Montana Outdoors

May 9, 2008


During a hike up into Munson Creek that took most of the day today and stopped at the 3,800 foot level because of heavy snow on the trail, I was intrigued by some large areas of leaves that looked as though they belonged to huge violets. There were a number of buds among them that were clearly not those of violets (much too large) but no full blossoms. On my return, at a quarter of a mile from the trail head a heavy storm suddenly swept in consisting of hail and rain both, and then, as luck would have it, there was one in full bloom. One more photo taken from under a small umbrella that’s always in a pocket of my pack for such occasions.

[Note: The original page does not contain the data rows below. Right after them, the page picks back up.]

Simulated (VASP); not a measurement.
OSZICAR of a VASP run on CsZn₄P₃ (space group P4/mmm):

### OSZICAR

Mule-ears, Wyethia amplexicaulis, (Sunflower family), are found only in Washington, Idaho, Montana, Oregon, Wyoming, Nevada, Utah and Colorado. This blossom is about 3 inches across.



  1. Great photos, especially in those conditions! We have Mule’s Earshere too, all over California, but as such things often go, it’s actually a different species, Wyethia helenioides. At least it’s in the same genus as yours! A quick trip through the excellent CalPhotos, searching for Wyethia turns up a number of species referred to as Mule’s Ears, including your W. amplexicaulis, and according to the every-useful USDA plants database, W. helenioides looks like it replaces W. amplexicaulis in California.


    Comment by Adam R. Paul — May 10, 2008 @ 10:12 am

  2. Some of the species are so close to each other. I saw on one site that these come in white also, supposedly in western Montana but I’ve never seen them. I bet they’re spectacular!


    Comment by montucky — May 10, 2008 @ 4:18 pm

  3. I’ve bookmarked many blogs – yours is my favorite! Your photos! Incredible…..


    Comment by Maureen — May 10, 2008 @ 8:06 pm

  4. Thank you Maureen! You are too kind!


    Comment by montucky — May 10, 2008 @ 11:12 pm

  5. Even on rainy days we can find such wonders as this. Thanks for sharing it.



    Comment by knightofswords — May 11, 2008 @ 8:59 am

  6. Rainy days are exceptional to me because they tend to limit the focal length of my distractions.


    Comment by montucky — May 11, 2008 @ 10:12 am

  7. Pretty shots… there were a few on the mt. yesterday but I didn’t stop to take the photograph. I was too excited that I finally could get all the way to the top of the mt with only about two feet of snow standing in the way. We had fun and completely wore out the pups. (funny how on some day’s I just don’t take pictures at all!) Hopefully they will still be around when I take the second trip of the year.


    Comment by aullori — May 11, 2008 @ 3:24 pm

  8. I sure envy your trip to the top. I keep trying but so far haven’t even come close. The forecast for next week is for warm days, so maybe it will clear out at least a little snow. I have two places I want to try.


    Comment by montucky — May 11, 2008 @ 6:53 pm

  9. Hmm… a small umbrella in the pack. I need one of those! Very pretty flower!


    Comment by winterwoman — May 12, 2008 @ 4:56 am

  10. You might laugh at me for this, but several years ago I was doing some field tech work most of which was outdoors, and on one job on a very rainy day the only thing I could find for rain protection was a small girl’s umbrella (red) which collapses down to 8 inches long. After that job I stuffed it in a pocket on my pack it became a part of my hiking gear to keep my camera dry and let me take photos on rainy days.